Bloomberg also has this nugget this morning:

The Federal Reserve received no requests from investors for loans to buy new commercial mortgage-backed securities under an emergency program aimed at reducing borrowing costs and reviving U.S. economic growth.

The New York Fed announced the absence of loan requests yesterday, the first monthly deadline for investors to apply for loans to buy new CMBS through the Term Asset-Backed Securities Loan Facility, or TALF. No issuers have publicly announced debt that’s eligible for the program.

New York Fed President William Dudley set expectations low, saying in a June 4 speech that he didn’t foresee any activity because the securitization process “takes quite a while to ramp up.” He asked his audience not to “take that as a mark of the success of the CMBS effort, please.”

The stakes of TALF aid for CMBS extend beyond the markets for office and retail space. Worsening problems in the commercial mortgage market may accelerate the drop in property values, increase defaults and weaken banks’ finances, Dudley said in the speech.

The Fed has made $25.2 billion in TALF loans for other securities, including those backed by auto and credit-card debt.

“This is not an embarrassment for the Fed, but it does show there is a slow discovery process on the part of investors and originators,” said Chris Rupkey, chief financial economist at Bank of Tokyo-Mitsubishi UFJ Ltd. in New York.

‘Toughest to Crack’

Among asset classes targeted by the Fed through the TALF, “commercial real estate is going to be the toughest to crack as its financing is very long-term in nature,” Rupkey said.

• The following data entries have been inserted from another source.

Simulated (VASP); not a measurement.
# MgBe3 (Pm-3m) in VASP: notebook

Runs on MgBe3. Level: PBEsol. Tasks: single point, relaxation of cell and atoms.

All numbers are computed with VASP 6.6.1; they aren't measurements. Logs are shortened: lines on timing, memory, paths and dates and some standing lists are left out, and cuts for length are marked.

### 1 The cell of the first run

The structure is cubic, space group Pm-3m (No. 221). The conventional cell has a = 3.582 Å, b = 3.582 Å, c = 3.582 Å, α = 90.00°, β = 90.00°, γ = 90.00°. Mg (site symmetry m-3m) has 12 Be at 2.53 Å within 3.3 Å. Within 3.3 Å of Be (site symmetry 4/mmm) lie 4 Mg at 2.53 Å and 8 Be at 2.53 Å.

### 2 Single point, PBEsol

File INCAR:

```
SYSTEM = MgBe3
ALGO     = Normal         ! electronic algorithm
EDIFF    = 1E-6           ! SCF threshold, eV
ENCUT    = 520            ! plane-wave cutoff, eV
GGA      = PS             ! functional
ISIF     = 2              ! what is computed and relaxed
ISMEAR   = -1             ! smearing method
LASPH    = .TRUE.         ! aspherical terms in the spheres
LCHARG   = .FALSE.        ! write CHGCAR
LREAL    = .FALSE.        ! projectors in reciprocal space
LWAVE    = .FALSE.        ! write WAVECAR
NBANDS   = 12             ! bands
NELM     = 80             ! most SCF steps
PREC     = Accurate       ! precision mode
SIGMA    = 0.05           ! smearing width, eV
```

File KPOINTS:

Yesterday’s deadline applied to securities issued this year. In late July, the Fed will start accepting investor requests for loans to purchase older CMBS.

The Fed, acceding to an industry request in May, authorized TALF loans of as long as five years, up from three years for other parts of the TALF. Real estate groups including the Mortgage Bankers Association had lobbied the Fed for the extended loan terms.

Fed officials hope the TALF -- an emergency program that may make as much as $1 trillion in loans -- will help revive the $760 billion market for CMBS. That in turn may lower interest rates and expand the availability of loans for the commercial real estate market.

“The revival of the CMBS market is essential to stabilizing the commercial real estate market,” Dudley said in the speech.

Slow Start

A slow start for the TALF’s CMBS support would mirror the first phase for other asset-backed debt, which began in March with $4.7 billion in requests followed by $1.7 billion in April. Loan requests exceeded $10 billion in both May and this month.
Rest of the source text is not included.